Klaudia//December 22, 2022
Terius “The-Dream” Gesteeldt-Diamant stands on the verge of several big milestones: He’s nominated for six Grammys, including Album of the Year for Beyoncé’s Renaissance, and Song and Record of the Year for that album’s “Break My Soul.” And, in what is perhaps the most personal accomplishment, he got a nod for the first-ever award for Songwriter of the Year for his part in penning music for Bey, Rosalía, Brent Faiyaz and Pusha T.

Over two conversations, one sitting in the pool house of his Atlanta residence and another over the phone, The-Dream goes deep into what inspires him, the unlikely origins of “Break My Soul” and more.

Let’s talk about the relationship between you and Beyoncé. This is an artist who does anthems. It’s one thing when you talk wild shit to other people, how do you work with someone like her where you’re telling her, “You should say it this way…”

That's my Virgo sister right there. So I'm the friend that's there that just happens to know how to relate musically, of course. I could look at her and just like, Nah. I know exactly what to say for this thing. People don't believe this most times, but it's the same thing that you're doing. I am a reporter. I'm just reporting emotions. I'm reporting Bey back to herself. Even shit she's missed. “You can't keep up with what the fuck you doing. I saw what happened yesterday and I could write the whole day down whole album if you needed me to, because I saw. You couldn't have seen it. You were doing it.” So in most things like “Single Ladies,” and I've said this before, where it's like, Oh, it's actually an easy story to write. … She's already written most of the shit that you're trying to write because there's only one motherfucker you can write that for.

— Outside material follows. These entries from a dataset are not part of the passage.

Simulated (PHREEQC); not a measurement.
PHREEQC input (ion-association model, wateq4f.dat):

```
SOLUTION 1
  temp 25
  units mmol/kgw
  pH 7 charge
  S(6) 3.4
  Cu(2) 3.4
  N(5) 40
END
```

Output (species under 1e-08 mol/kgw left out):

So for her, Rih, Jay—I get up for that because I now have a job to write the wealthiest outlandish shit that I can possibly say, but knowing exactly where the fuck I come from, in part reminding them . You still know them Jordans drop on Saturday. I'm breaking it down: This is what we're going to say because this is what you say. So now let's figure out a fresh way. I wanna say it in a fresh way, that's the gift. But the shit you're saying is the shit you're saying already.

Since we’ve been talking about the songwriting process, can you give me a soup-to-nuts breakdown of how a song like Beyoncé’s “Cuff It” came to be?

I'll give you both that and “Break My Soul.” With “Cuff it” we were trying to graduate the song to a certain space, so it needed a certain lift on it. “F– up the night” was already there and I remember Bey saying, “I need you to do that Dream thing you do and make this…you know, it just needs to go up.” And man, we just got in the room and I was just thinking of ideas of who could make it. As a producer, I'm trying to figure out how to simulate exactly what we were feeling or wanted to feel with that song. What's a Vegas night at 2 a.m. in the morning, you know, what's going to make it a thing?

And I said I gotta call Nile . I gotta call Nile! And of course the base of the record was already there and established and Bey had brought the thing halfway home. It was just about making sure we went to outer space at the end. So we went from the juke joint and put it on the spaceship.

A song like “Break My Soul” which is a song I probably wrote like 85 percent of the lyrics on that record and 85 percent of the track as well. That particular song, Bey had already cut and forgot about it at this special time in her life. I can't wait for her to talk about it, if she does. It's not for me to speak about it. Because of what she was doing, that was the beautiful thing. She couldn't really remember that she was doing it.

I had to remind her of that record and of course, she got excited all over again. And I would have reminded her sooner. I just thought that she was over it. When I first did the record, I had just moved from one house to another house and I was just sitting there in the foyer just playing around to see if my equipment is set up right. And the song just came about and I remember having it and I was like, “Oh my God, this is a smash, probably. Let me make sure I get it to Bey.” And so there's a rough demo that she has and that she loved from the beginning. It was that simple. Get in the foyer. Plug the MPC up, get some Pro Tools going, annnnnnnnd action. And voila. You know, when you leave a man to his own to his own tools...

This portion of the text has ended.